Nope. YOU have stated that YOU don't know what a grue is. Then you did some magical math to asign a probability to it. That's what I am objecting to. If you were uncertain, that'd be different--but YOU said YOU don't know.
I'm saying nothing about knowledge as such. I am saying that your self-reported knowledge OF THIS SITUATION is nil. We can state with certainty that you do not know what a grue is, because you said so. It's a given. Anything that comes after that, therefore, that isn't "How do I find out what a grue is?", is a statement not based on evidence.
The propositions H1, there is a grue in my house, and H2 there isn't have equal probabilities to me
because of my total ignorance about them. The logic is simple: I have no reason to believe that P(H1) > P(H0) and no reason to believe that P(H0) > P(H1), but P(H1) + P(H0) = 1; therefore, P(H1) = P(H0) = 0.5. This is the
principle of indifference. As the article explains:
The principle of indifference (also called principle of insufficient reason) is a rule for assigning epistemic probabilities. Suppose that there are n > 1 mutually exclusive and collectively exhaustive possibilities. The principle of indifference states that if the n possibilities are indistinguishable except for their names, then each possibility should be assigned a probability equal to 1/n. In Bayesian probability, this is the simplest non-informative prior....
The "Principle of insufficient reason" was renamed the "Principle of Indifference" by the economist John Maynard Keynes (1921), who was careful to note that it applies only when there is no knowledge indicating unequal probabilities.
A principle of how to assign probabilities to two mutually exclusive and collectively exhaustive possibilities that are indistinguishable except for their names, you know, like "grue" and "no grue," that applies when there is
no knowledge indicating unequal probabilities.
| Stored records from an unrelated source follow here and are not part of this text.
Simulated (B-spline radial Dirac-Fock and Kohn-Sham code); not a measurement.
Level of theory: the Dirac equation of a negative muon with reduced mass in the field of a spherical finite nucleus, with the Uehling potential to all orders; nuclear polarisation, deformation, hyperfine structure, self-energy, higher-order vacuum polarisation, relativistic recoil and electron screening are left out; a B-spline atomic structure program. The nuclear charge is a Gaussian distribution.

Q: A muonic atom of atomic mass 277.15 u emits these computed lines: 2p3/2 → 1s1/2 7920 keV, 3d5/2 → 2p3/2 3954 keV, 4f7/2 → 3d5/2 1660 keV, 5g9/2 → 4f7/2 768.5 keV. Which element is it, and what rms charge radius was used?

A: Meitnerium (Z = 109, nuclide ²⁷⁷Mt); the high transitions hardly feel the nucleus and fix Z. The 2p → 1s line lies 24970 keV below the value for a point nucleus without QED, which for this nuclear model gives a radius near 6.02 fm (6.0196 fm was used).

Actually, it's rather hillarious that you accuse me of not acknowledging shades of confidence in conclusions, given my area of expertise. Paleontology is basically a case-study in how to determine how confident one can be in one's conclusions.
On the contrary, it is rather sad that if that is your job that you don't understand how to apply Bayesian statistics.
However, it also demands a very strict acknowledgement of the limits of one's knowledge, and that's where I find you committing an error. If you have no data, you can't say anything--that's the principle I was taught, and the principle every scientist ostensibly if not actually accepts.
On the contrary, most scientists, when doing a Bayesian hypothesis test, would give equal prior probability to the two competing hypotheses, to avoid biasing the test in one direction or the other.
If you can't define the term, how can you asign probability? How can you possibly know that the probability is 50%?
As I've said more than once in the thread, it is a mistake to think that there is a "the probability" to know. Bayesian probabilities are numbers used to quantify our degree of uncertainty about things. In the grue problem, my degree of uncertainty is equal for both propositions precisely because I know nothing about either of them. Equal uncertainty about two propositions whose uncertainties have to add to 1 implies that my degree of uncertainty in each should be represented by the number 0.5.
Why not 25%? Why not 99%?
Because 25% would imply that I think the other proposition is 3 times as likely, but I don't; and 99% would imply that I think the proposition is 99 times as likely as the other, but I don't.
Saying "Well, there are two posibilities" doesn't work.
It does if you have no reason to believe that one possibility is more probable than the other.
My dad used to say that all statistics were 50/50--either it happened or it didn't. You're using the same logic here, except that when my dad did it he was at least joking.
No, just because the numbers are the same, the logic is not.
ETA: I'm always willing to be proven wrong. Please provide the data you used to asign the probabilities--the data regarding grues, not the number of possible outcomes. If you can't do that, you can't asign probability, not rationally. And the only rational conclusion is "I don't know"--which you've already stated.
No, you are not willing to be proven wrong; you're not even willing to consider that you might be wrong. But your steadfastness is easy to understand. After all, you are a better scientist than Feynman, and apparently a better mathematician than Laplace.